Before he began his presentation, Pritchard was given the Westwood Historical Society’s Quarter Century Award for his twenty-five years of service. Pritchard has held a wide variety of roles in Westwood, from Scouting and pastoral work to the spelling bee and academic decathlon. The Historical Society noted they were especially thankful for his efforts inputting their collections into the computer.
Pritchard wanted to give an overview of the history of chocolate, then weave Massachusetts’ role into the presentation at the appropriate chronological point. Right off the bat, Pritchard provided some interesting information people likely hadn’t heard about before. While the idea that the Aztecs were the first to use chocolate has been long believed, recent discoveries of cacao residue in vessels has meant chocolate usage actually dates to 450 BC. Still, the Aztecs did use cacao as a drink served with chili peppers - but it was reserved for the elite (according to Pritchard you needed Montezuma’s permission). Chocolate remained a drink for a long time, served with a foam on top created by transferring it from cup to cup.
“I’ve tried it. It took a long time” Pritchard noted. “And it didn’t taste like Frappuccino.”
One of the most interesting things about Pritchard’s presentation was that he had an array of props in front of him to help illustrate his point. So, if Pritchard was talking about what a cacao bean looked like and how it’s processed, he had a real one to use as an illustration. At the end of the presentation, the crowd came up to touch the various items he had, as well as to ask any questions about them.When the history of chocolate in Holland came up, Pritchard noted that from his work, he is an expert in Dutch cocoa. Pritchard worked for the Merckens Chocolate Company at their factory in Mansfield. The company somehow figured out a way to consistently make black Dutch cocoa without stopping.
“I can’t tell you how, since they made me sign a piece of paper,” he explained, “but I can make an Oreo in my kitchen.”
Pritchard noted that Cambridge had many confectionary companies, including NECCO, which caused a mini panic when they were forced to stop production of their Valentine’s hearts. And while he noted there have been many other Massachusetts companies that made candy - like Fanny Farmer, Brigham’s, Bailey’s, and Schrafft’s in Charlestown - it was clear the Walter Baker Chocolate Factory in Dorchester Lower Mills was the one people wanted to know about.
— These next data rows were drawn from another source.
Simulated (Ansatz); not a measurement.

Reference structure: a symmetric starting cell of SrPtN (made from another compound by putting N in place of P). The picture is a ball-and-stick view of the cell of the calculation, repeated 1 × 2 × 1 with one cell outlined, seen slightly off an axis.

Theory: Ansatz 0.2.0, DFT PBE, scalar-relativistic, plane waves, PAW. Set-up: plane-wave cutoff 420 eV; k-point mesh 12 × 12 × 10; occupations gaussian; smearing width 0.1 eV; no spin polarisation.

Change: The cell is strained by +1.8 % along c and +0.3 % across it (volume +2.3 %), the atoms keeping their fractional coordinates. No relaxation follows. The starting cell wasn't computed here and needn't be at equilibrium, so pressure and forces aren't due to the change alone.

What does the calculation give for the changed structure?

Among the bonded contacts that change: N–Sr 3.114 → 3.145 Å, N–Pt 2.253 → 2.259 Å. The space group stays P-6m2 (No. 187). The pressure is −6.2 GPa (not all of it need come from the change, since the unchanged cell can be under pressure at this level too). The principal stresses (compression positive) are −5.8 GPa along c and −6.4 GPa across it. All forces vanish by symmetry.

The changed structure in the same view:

While still in business, Pritchard noted that since moving to Dover, Delaware in the sixties, he suspects they aren’t making chocolate anymore, but “private labeling,” - essentially putting their name on something another company actually created. However, the remnants of the company are all over Boston. For example, after Pritchard talked about how the company’s famed logo, “The Chocolate Lady,” came from a painting by Swiss painter Jean-Étienne Liotard, a woman in the audience said that her mom worked for the company and used to get dressed up as the image to visit local supermarkets (and for the Dorchester Day parade).
At the end of his presentation, Pritchard fielded a few questions. After whether or not chocolate was healthy was brought up, Pritchard noted that dark chocolate is considered better for you than milk chocolate, before relaying a story about one of his brushes with the media. In an article for the Boston Herald, Pritchard was quoted as saying that chocolate has been found to prevent plaque buildup in your arteries. Horrified, he called the editor and made them issue a retraction.
Pritchard did say that chocolate has been proven to reduce plaque buildup, but he didn’t say in your arteries - he said on your teeth.